Seattle Pacific University's Student Newspaper

The Falcon

Seattle Pacific University's Student Newspaper

The Falcon

Purpose chosen over convention

Nettie+Silvernale+is+a+fifth+year+senior+at+SPU.%0A%0ASteven+Jenkins+%7C+The+Falcon
STEVEN JENKINS
Nettie Silvernale is a fifth year senior at SPU. Steven Jenkins | The Falcon

Silvernale takes on year five at SPU

Although she was a senior, Nettie Silvernale did not graduate last spring.
Silvernale is currently in the second quarter of her fifth year as a student at Seattle Pacific University. Graduating in March, this quarter will also be her last.

Silvernale has not yet graduated because of a significant shift she experienced during her junior year; her roommate passed away unexpectedly.

After realizing how precious life is, and how brief it can be, Silvernale’s dissatisfaction with her life plan led her to take a more purpose-focused approach to her studies.

“That’s when I started to really evaluate: What am I doing?” Silvernale said.

Silvernale’s former roommate and friend, Erin Kimminau, was passionate about social justice and spent her time serving others; Kimminau was a founding member of the SPU Justice Coalition.

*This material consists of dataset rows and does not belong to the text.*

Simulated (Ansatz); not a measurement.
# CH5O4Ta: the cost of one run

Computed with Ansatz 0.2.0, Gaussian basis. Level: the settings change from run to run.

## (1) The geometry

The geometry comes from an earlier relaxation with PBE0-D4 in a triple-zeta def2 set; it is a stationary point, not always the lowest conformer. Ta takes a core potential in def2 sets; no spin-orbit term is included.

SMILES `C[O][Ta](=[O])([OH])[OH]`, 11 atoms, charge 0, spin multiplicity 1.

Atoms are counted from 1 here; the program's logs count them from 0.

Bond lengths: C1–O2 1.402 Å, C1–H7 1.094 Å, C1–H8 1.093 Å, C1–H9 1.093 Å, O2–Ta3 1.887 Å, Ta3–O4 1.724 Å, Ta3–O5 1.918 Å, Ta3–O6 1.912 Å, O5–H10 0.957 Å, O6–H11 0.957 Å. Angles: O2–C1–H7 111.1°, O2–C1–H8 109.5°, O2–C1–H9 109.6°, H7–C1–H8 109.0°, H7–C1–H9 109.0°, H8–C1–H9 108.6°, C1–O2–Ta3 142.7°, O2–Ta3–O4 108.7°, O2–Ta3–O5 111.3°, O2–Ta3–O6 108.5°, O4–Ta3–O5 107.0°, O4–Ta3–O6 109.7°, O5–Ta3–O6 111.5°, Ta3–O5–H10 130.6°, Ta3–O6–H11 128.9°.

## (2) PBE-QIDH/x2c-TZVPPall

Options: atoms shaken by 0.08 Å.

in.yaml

“I think she was one of the most compassionate, strong, intelligent individuals I knew,” Silvernale said, smiling.

According to an article in Response Magazine, Kimminau was also a student ministry coordinator and tutor on campus, as well as a women’s shelter worker and advocate for the disabled.

Kimminau was killed in a car accident on the way home from the Standing Rock Indian Reservation in North Dakota, where she had gone to show solidarity against the Dakota Access Pipeline, the article reported.

“I feel some sort of an obligation to carry on what Erin was doing,” Silvernale said.

The summer after her junior year, Silvernale had a financial accounting internship lined up and, despite the recent circumstances, she decided to follow through with it. In light of her loss, however, Silvernale carried a new mindset into the internship as she began to question whether that was the career path she really wanted to take.

It was during the internship, sitting behind a computer screen managing corporate taxes, when Silvernale confirmed that the uncertainty she felt came from a lacking sense of purpose.

“Why am I spending the time, the little time that I have here that I don’t know when it’s going to end, just serving myself and doing something that [gives me] mediocre happiness?” Silvernale asked.

“I wanted to do something that at the end of my life I can look back and say, ‘I’m so happy I spent my life doing that,’ … making a difference, or trying to.”

Thus, Silvernale evaluated which classes she had completed at SPU and got right to work on curating a custom economics major that would allow her to take more sociology classes and, therefore, a more meaningful approach to the discipline in which she was already so invested.

In order to do this, however, Silvernale had to continue into her fifth year.

“I feel like everybody thinks of school like it should be a very linear process, and I thought about that — but my journey has not been linear,” Silvernale said.

Although she did have a linear plan to begin with, and loved the sense of comfort she felt within the confines of it, Silvernale did not predict that she would be where she is currently.

“You are just programmed [to think that] you have to finish within a certain time period, you have to have a plan set up, you have to know exactly where you’re going, but it’s not like that.”

Instead, Silvernale is now pursuing a different vocation than she initially intended — one she is passionate about and one she feels can contribute to a more meaningful cause.
Silvernale’s original plan was to study accounting in order to become a public accountant for a Big Four accounting firm.

Now, however, Silvernale is triple majoring in accounting, business administration and developmental economics, and dreams of commiting her life to gender development research.

Silvernale feels as though this extra time has granted her the privilege of slowing down in order to explore what excites her and refine her passions into a new dream.

“I’m so fortunate to be here in the first place, so I want to take advantage of that and not just do what society tells me I should be doing or what I’m going to make the most money with or what has the most prestige. I’m going to do what I’m actually interested in and what I can contribute to.”

Silvernale is in the process of applying to a graduate program which will allow her to conduct her own primary research study abroad and graduate with a Bachelor of Science in International Development Economics.

She is also considering continuing her education and getting her Ph.D., hoping to learn more about the global gender gap through microeconomic gender development research.

Inspired by her commitment to work toward positive change, Silvernale still attributes her new, passion-driven plan to the friend that she lost.

“She out of all the people in my life, I think, educated me the most on what’s going on in the world. And I would love to do that for others.”